A1The International Financial Reporting Standard for Small and Medium-sized Entities (IFRS for SMEs) was developed in response to international demand for the IASB (The International Accounting Standards Board) to develop global standards for small and medium-sized entities (SMEs).  The Standard was issued in 2009, and has since been widely adopted. The IASB had decided that the IFRS for SMEs should be subject to a review approximately once every three years.

In May 2015 the IASB announced the amendments to the standards, which followed from its first comprehensive review. After consulting widely with constituents, the IASB concluded that the IFRS for SMEs required little change.  However, some areas were identified where targeted improvements could be made.

The most significant changes, which relate to transactions commonly encountered by SMEs, are:

  1. Property, plant and equipment (PPE): Permitting SMEs to use the revaluation model subsequent to initial recognition.

The result of this change is that entities that compile financial statements in terms of IFRS for SMEs can now choose to measure items of PPE at their fair values, provided these values can be estimated reliably. It is important to note that if an item of PPE is revalued, the entire class of PPE to which that asset belongs shall be revalued. This amendment should be applied prospectively from the beginning of the period the option is first adopted.

The frequency of revaluation depends upon the changes in fair values of the items of PPE being revalued. If the fair value of a revalued asset significantly changes from its carrying amount (which would be the most recent revalued amount less accumulated depreciation), management should obtain a new revaluation. Management would furthermore need to have a revaluation policy that stipulates the regularity and basis on which revaluations are performed. The guidance contained in IFRS proposes, except for PPE items that experience significant and volatile changes in fair value, that it may be necessary to revalue the class only every three to five years.

The tax effect on revaluations is accounted for as deferred tax. The tax obligation or benefit arising from revaluations will only materialise upon disposal of the revalued PPE.

The accounting treatment for revaluations is complicated and it is advised that guidance be obtained from an accredited accountant in this regard.

  1. Deferred income taxes: Aligning the main recognition and measurement requirements with IFRS. 

The IFRS for SMEs is currently based on ED/2009/2 Income Tax, which was never finalised by the IASB. The standard is now finalised and the recognition and measurement requirements are aligned with IFRS.

  1. Alignment of the main recognition and measurement requirements for exploration and evaluation (E&E) assets, with IFRS 6 Exploration for and Evaluation of Mineral Resources.

Entities can now make a policy choice as to which expenditures will be included in E&E assets, provided that the policy is applied consistently. Guidance that is more favourable is now available when identifying whether an E&E asset might be impaired.
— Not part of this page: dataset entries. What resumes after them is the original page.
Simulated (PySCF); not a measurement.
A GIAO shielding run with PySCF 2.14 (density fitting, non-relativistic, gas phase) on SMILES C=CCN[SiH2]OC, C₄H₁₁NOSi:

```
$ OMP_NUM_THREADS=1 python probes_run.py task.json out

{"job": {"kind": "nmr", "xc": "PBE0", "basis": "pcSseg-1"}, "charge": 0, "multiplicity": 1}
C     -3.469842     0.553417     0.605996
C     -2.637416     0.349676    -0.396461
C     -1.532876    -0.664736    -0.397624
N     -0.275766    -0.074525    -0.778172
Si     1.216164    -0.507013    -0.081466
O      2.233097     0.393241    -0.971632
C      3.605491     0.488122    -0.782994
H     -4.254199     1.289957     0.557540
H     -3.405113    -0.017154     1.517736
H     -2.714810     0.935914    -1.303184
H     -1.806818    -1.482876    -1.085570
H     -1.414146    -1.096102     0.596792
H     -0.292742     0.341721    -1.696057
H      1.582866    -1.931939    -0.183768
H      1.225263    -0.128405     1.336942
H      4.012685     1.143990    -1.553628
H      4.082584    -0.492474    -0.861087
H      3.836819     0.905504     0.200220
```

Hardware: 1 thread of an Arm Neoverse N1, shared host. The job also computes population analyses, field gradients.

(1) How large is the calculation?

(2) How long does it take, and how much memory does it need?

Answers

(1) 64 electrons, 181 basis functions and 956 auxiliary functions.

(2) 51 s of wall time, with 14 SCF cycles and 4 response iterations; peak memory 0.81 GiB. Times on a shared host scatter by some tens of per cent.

  1. Intangible assets: minor amendments and inclusions.

Amendments and inclusions were made to the standard, and they are briefly presented as follows:

  • Intangible assets acquired in a business combination for which an entity is unable to measure reliably the fair value of the asset without undue cost or effort at acquisition date, are not recognised.
  • An entity is permitted to apply a useful life of less than 10 years when it cannot reliably determine the useful life of the intangible asset or goodwill, in contrast to the current IFRS for SMEs, where the period is fixed at 10 years under these conditions.
  1. Consolidated and Separate Financial Statements: minor amendments and inclusions.

Amendments and inclusions were made to the standard, and they are briefly presented as follows:

  • A subsidiary acquired with the intention to relinquish it within one year from the date of acquisition, is not consolidated. The investment in the subsidiary is measured at fair value. If the fair value cannot be determined without undue cost or effort, the investment is measured at amortised cost.
  • Where it is impractical for a subsidiary to prepare financial statements for the same reporting date, the parent entity should use the most recent financial statements of the subsidiary and adjust for the effects of transactions or events between the two reporting dates.
  • Where an entity prepares separate financial statements it can account for investments in associates, jointly controlled entities or subsidiaries at cost less impairment or at fair value or use the equity method.
  1. Additional undue cost or effort exemptions

When an accounting approach, where permitted, requires undue cost or effort for the company, these exemptions provide permission to deviate and follow a specified alternative. The IASB has also added clarifying guidance on when these exemptions could apply. The exemptions can be applied if the incremental cost (for example valuation fees), or additional effort (for example time spent by employees) is expected to substantially outweigh the benefit provided to the users of the financial statements of having this information. They can be applicable on both initial recognition and subsequent measurement. Entities must disclose the reasons for using the exemptions and explain why applying the requirements would involve undue cost and effort.

The majority of the amendments clarify existing requirements or add supporting guidance, rather than changes to the underlying requirements in the IFRS for SMEs. Consequently, for most SMEs and users of their financial statements, the amendments are expected to improve understanding of the existing requirements, without having a significant effect on an SME’s financial reporting practices and financial statements.

The amendments should be applied for annual periods beginning on or after 1 January 2017, but earlier adoption is permitted provided all amendments are applied at the same time.

Please note that this article is specifically aimed at the ASL Incorporated readers and client base, and does not  contain all changes made by the IASB.